The Catholic Bishop of Galway is objecting “on moral grounds” to a $58,000 grant given to a Galway LGBT resource center by the St. Vincent de Paul Society (SVP).  
 
Galway City Council had previously pledged to provide the contribution, which was approved by the SVP’s Maureen O’Connell Fund and paid for over a span of three years to ‘Amach! LGBT Galway.’
 
Bishop Martin Drennan is now calling the SVP’s reputation “and morals” into question and is demanding answers from the society, requesting that they reexamine “the worthiness of the cause.”
 
“On moral grounds we can’t support [the grant],” he told Galway Bay FM’s "The Keith Finnegan Show." “Homosexual activity is in our eyes morally wrong behavior and we cannot put funds at the service of what we don’t believe is morally correct.”
 
He told the radio show that he hoped the matter could be resolved in a way that would restore the image of the society: “We want to keep in mind the good work that the St. Vincent de Paul does throughout the country,” he said. “We don’t know the full facts of the story yet.”
 
The St. Vincent de Paul Society is a Christian voluntary organization that aims to lend any charitable, unbiased help to those in need. “No work of charity is foreign to the Society,” their mission statement reads, “we are involved in a diverse range of activities characterized by support and friendship, promoting self-sufficiency, and working for social justice.”
 
A SVP spokesman told the Irish Times that their position was to help in a non-judgmental way; the decision to help Amach was “made purely on the basis of need in the Galway area, in the same way as all requests for support are assessed.
 
“It does not signify any other motive,” he said. The Society does not have a formal affiliation with the Catholic Church, but their relationship with local clergy is strong.
 
Amach! LGBT Galway is supported locally by many resource centers, community organizations and mainstream agencies, such as Galway City Council and the Galway City Partnership.

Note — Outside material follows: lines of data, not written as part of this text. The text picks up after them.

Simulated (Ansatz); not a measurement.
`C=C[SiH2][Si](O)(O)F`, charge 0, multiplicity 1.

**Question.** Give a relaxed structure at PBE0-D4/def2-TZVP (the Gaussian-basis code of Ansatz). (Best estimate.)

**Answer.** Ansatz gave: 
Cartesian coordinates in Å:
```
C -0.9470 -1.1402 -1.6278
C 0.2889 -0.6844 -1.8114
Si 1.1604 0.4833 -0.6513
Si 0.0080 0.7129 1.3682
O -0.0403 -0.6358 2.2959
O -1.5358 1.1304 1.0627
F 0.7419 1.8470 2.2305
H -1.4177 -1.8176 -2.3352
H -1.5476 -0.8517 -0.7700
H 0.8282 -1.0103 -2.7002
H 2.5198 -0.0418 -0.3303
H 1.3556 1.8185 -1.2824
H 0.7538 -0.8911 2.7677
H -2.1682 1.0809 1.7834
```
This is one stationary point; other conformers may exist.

Their goal is to “ensure the establishment of an accessible and dedicated LGBT space to address isolation by providing an alcohol-free venue for social networking and other vital supports” - and the SVP mission statement highlights the society’s commitment to identifying the root of social exclusion in Ireland.

According to the Bishop, however, “it supports an organization we don’t agree with, and we can’t support it anymore.” He has made contact with the SVP to seek further clarity on the issue.
 
In 2009, there were several calls for Bishop Drennan to resign from his post for his inclusion in the Murphy Report, surrounding a sexual abuse scandal in the Catholic archdiocese of Dublin.